Wouldn’t it be wonderful if we all went back to the original meaning of Boxing Day? Everyone could load up a box with things for a needy individual or family – toiletries; warm hats, gloves, and coats for the winter; some food; a toy or two for the children – and deliver it in person. Then we could all come back to our warm and cozy homes filled with all the things we need (and most of the things we want), and get on with enjoying the day off work. I’d even be willing to sit in traffic for that kind of Boxing Day.

In the meantime, today’s traffic jam taught me something important: when the zombie apocalypse comes and we all need to flee the city, don’t drive – take the bakfiets!

 

June 21, 2011

what the flat tire taught me

by Decemberbaby

The flat tire has been fixed, actually replaced with a kevlar-lined tire that is 80% puncture-proof. I’m not quite so annoyed as I was yesterday, and I’ve had some time to reflect on the whole flat tire incident.

After discovering that my tire was flat, I went into the school office to call Mr. December and let him know that he’d have to pick us up from our playdate at the park. I figured I could make it the five blocks from the school… turns out I couldn’t. On the upside, when I dismounted just 50 metres from the school entrance, another mom stopped and offered assistance. I sent the two girls to the park in her car, walked the bakfiets to my parents’ house (two blocks away) and hitched a ride back to the park with my mom (plan b was to put N in the baby seat on my mom’s bike and cycle to the park). Problem solved.

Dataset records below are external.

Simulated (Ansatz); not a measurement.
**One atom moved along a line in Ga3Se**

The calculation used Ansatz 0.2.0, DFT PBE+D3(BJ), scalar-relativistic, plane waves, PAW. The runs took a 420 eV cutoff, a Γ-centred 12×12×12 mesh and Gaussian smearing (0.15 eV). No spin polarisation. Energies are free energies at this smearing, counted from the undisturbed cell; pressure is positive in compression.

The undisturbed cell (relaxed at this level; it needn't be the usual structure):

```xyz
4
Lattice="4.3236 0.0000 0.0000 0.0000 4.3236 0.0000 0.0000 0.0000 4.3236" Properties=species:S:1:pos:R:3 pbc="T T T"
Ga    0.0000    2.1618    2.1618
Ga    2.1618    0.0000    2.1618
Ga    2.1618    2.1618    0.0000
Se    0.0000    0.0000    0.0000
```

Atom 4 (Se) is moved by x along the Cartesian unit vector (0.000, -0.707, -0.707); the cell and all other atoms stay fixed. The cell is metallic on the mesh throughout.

It would undoubtedly have been easier if I’d had my cellphone with me. I could have called the other girl’s mom and explained the situation. She could have met us at the school and driven all of us to the park. I could have called Mr. D at the exact moment I wanted him to come pick us up. But you know what? I found a solution (with the help of members of the community) and everyone got where they needed to go.

What I realized was this: these days parents send their kids off with cellphones, secure in the knowledge that if anything unexpected happens their child can call them for help. What our kids might be missing, though, is the opportunity to learn about problem-solving. Will they know what to do if their cellphone battery dies, or if the phone is lost or stolen? Or will they sit down helplessly and cry about it? I don’t know about the rest of you, but I’m not sending my kid out armed with a cellphone and nothing else. Before K and N are allowed to venture forth on their own, they’re going to need to understand how to access help in our community.

Community. It’s the operative word in this post, isn’t it? Our school community helped me solve a problem. Community is a safety net for us and our kids, but only if we actively build and nurture it.

December 14, 2010

The community we crave

by Decemberbaby

Mr. December and I have been reading and discussing the book “Radical Homemakers”. If you haven’t read it, you should. One of the things I love about it is the fact that it acknowledges the sick devotion our culture has to “work”, which we all use to mean a paid career. It’s killing, isn’t it, that people work a whole month to earn enough money to pay for their second car, which they wouldn’t need if they weren’t working? But I digress.

The thing about the book and its philosophy is that, in order to be more self-sufficient and become a “net producer” rather than a “net consumer”, it really is best to be in a community of like-minded people. Community support, bartering, and skill-sharing seem to be integral to the life of a Radical Homemaker. They are also essential to the kind of community I want to live in. And yet… it just doesn’t exist.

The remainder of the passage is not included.